Regarding the current valuation round, we anticipate that credible changes to the actuarial assumptions, alternative scheme benefit designs, and other legitimate measures are capable of substantially reducing the declared deficit and thus reducing its impact on the sector’s pension policy whilst ensuring a defined benefit scheme that is sustainable for the future. However, as Sir Eric suggests, that is largely a matter for the Trustees and actuaries to argue over and we are delighted that actuaries representing UCU, UUK and USS will finally all meet to discuss and transparently establish the USS funding position and latitude around the deficit to be declared.

On the proposed scheme changes

With regard to the means by which the final declared deficit should be dealt with, proper national negotiation is again vital. We welcome Sir Eric’s promise that he will be, “willing to support any combination of changes that will secure a sustainable future for the scheme and look to the USS JNC negotiations as the forum in which options should properly be explored” and that he, “owes a duty to staff to secure the best working conditions and reward that is possible and affordable”. We would only ask that Sir Eric uses his considerable influence to ensure that the views of USS and UCU members are fed into those national negotiations at an early stage and that genuine negotiation and proper consultation with staff takes place, not just a token formal USS consultation after the die has been cast. Whatever the strict legal interpretation of the employment contract may be, most staff view the current pension promise as an essential part of an implied contract that they have with the University and around which they have based extremely significant career and personal decisions. Radical cutbacks and changes made too fast are a betrayal of a promise and a betrayal of trust. Changes that amount to the biggest attack ever on the HE remuneration package, and which are likely to have their greatest impact on research-intensive and career-oriented universities such as ours, will have unintended and undesirable consequences for recruitment, retention and goodwill.
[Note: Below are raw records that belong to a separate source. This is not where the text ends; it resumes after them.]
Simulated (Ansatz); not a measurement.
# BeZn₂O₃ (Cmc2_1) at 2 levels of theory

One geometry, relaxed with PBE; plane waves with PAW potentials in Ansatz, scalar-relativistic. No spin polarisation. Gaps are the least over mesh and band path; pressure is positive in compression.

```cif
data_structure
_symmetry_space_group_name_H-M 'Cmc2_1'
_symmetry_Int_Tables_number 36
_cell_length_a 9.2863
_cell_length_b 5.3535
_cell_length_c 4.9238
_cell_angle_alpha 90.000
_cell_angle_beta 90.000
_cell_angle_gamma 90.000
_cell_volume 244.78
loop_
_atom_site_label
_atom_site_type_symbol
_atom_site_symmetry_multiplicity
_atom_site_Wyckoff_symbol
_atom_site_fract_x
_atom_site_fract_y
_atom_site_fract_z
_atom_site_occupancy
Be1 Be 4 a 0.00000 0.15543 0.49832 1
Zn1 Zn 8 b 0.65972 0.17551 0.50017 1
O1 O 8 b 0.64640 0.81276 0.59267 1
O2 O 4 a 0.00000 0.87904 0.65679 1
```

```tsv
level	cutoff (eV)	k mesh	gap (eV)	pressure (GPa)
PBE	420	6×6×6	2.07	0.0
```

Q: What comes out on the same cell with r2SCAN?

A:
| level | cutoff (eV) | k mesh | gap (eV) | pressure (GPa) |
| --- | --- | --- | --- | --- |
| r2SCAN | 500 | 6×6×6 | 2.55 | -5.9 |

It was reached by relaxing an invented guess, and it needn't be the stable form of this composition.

We understand that, unlike the Teachers’ Pension Scheme and other schemes that staff in our sector belong to or transfer between, USS itself is not a public sector scheme backed by the taxpayer. However, we wish that Sir Eric would make more of the anomalies and unfairness that this creates and be seen to use his considerable good offices to argue for greater consistency. What sense does it make that a member of staff at a pre-92 University such as Bristol could now enjoy, if that is the word, a substantially worse pension than an equivalent colleague in UWE? What effect does that have on morale, recruitment and retention of talented staff; and thus on the student experience? How can this possibly be justified on any grounds other than the narrowly financial, and are financial and market-based arguments now the only ones to influence sector pension policy? How can HE have allowed itself to get into such a manifestly divisive and unjust position? We believe that the discrepancy in benefits between USS and TPS is unsustainable and a key area for negotiation.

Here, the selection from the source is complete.